ADVANTAGEOUS EFFECTS OF INVENTION

According to the embodiment of the present invention, the construction machine can store the working oil discharged from the swing motor when the swing body is decelerated or accelerated, so as to effectively utilize the energy of the working oil.

Drawings

Fig. 1 is a diagram illustrating a conventional construction machine.

Fig. 2 shows the operating state of fig. 1.

Fig. 3 is a diagram showing a construction machine according to an embodiment of the present invention.

Fig. 4 shows a table for determining the operating state of the swing motor of the control unit according to the embodiment of the present invention.

Fig. 5 is a diagram showing a state when the turning body of fig. 3 is accelerated.

Fig. 6 is a diagram showing a state when the turning body decelerates according to the embodiment of the present invention.

Fig. 7 is a diagram showing a construction machine according to another embodiment of the present invention.

Detailed Description

Embodiments of the present invention will be described in detail below with reference to the accompanying drawings so that those skilled in the art to which the present invention pertains can easily carry out the embodiments. The invention may be embodied in many different forms and should not be construed as limited to the embodiments set forth herein.

It is noted that the drawings are diagrammatic and not to scale. Relative dimensions and proportions of parts shown in the figures have been shown exaggerated or reduced in size for the sake of clarity and convenience in the drawings, and any dimensions are exemplary only and not limiting. In addition, the same reference numerals are used for the same structural elements or components appearing in two or more drawings to embody similar features.

The embodiments of the present invention specifically show desirable embodiments of the present invention. As a result, various modifications of the illustration are expected. Thus, embodiments are not limited to the particular manner of the regions illustrated, and, for example, variations from the manner of fabrication are also included.

A construction machine 101 according to an embodiment of the present invention will be described with reference to fig. 3 to 5.

As illustrated in fig. 3, a construction machine 101 according to an embodiment of the present invention includes a main pump 100, a swing motor 200, a swing valve 300, a hydraulic oil control valve portion 500, a first accumulator 610, and a control portion 950.

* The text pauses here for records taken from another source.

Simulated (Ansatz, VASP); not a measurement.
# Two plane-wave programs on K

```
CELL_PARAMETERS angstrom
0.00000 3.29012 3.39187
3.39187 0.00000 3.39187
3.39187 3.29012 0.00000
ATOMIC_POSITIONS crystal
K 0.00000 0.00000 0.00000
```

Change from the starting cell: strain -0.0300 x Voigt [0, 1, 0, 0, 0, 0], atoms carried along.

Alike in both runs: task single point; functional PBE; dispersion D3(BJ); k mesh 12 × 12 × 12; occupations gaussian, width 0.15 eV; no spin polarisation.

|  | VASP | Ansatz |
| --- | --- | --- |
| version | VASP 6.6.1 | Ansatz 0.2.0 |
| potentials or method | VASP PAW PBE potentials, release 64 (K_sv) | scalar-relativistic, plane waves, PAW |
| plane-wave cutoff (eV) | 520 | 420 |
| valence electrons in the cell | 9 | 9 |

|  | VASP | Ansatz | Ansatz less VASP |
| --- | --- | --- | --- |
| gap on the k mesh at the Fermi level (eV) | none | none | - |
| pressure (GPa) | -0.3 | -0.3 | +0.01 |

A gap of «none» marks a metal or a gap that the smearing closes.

The main pump 100 receives oil from a tank and applies pressure to the oil to generate working oil that forms pressure to be able to drive the device. That is, the main pump 100 allows the oil supplied from the tank to have energy capable of driving the device.

The swing motor 200 receives hydraulic oil from the main pump 100 and operates. Specifically, the turning motor 200 enables a turning body provided on the upper portion of the traveling body of the construction machine 101 to perform turning motion.

The swing valve 300 controls the flow of the hydraulic oil from the main pump 100 to supply the hydraulic oil to the swing motor 200. Specifically, the swing valve 300 is disposed between the main pump 100 and the swing motor 200, and allows the working oil supplied from the main pump 100 to be supplied to the swing motor 200, and the working oil having passed through the swing motor 200 to be discharged to the tank.

The hydraulic oil control valve unit 500 controls the flow of the hydraulic oil according to the pressure of the hydraulic oil discharged from the swing motor 200. Specifically, the hydraulic oil control valve portion 500 may be switched according to the pressures of the hydraulic oil flowing into the swing motor 200 and the hydraulic oil discharged from the swing motor 200.

That is, the hydraulic oil control valve unit 500 controls the flow of the hydraulic oil discharged from the swing motor 200 by switching between the pressure of the hydraulic oil flowing into the swing motor 200 and the pressure of the hydraulic oil discharged from the swing motor 200. Alternatively, the hydraulic oil control valve unit 500 may control the flow of the hydraulic oil so that the hydraulic oil discharged from the swing motor 200 can be discharged to the tank through the swing valve 300.

The first accumulator 610 can store the hydraulic oil that has passed through the hydraulic oil control valve portion 500 when the swing motor 200 decelerates. That is, the hydraulic oil control valve unit 500 may supply the hydraulic oil that has passed through the swing motor 200 to the first accumulator 610.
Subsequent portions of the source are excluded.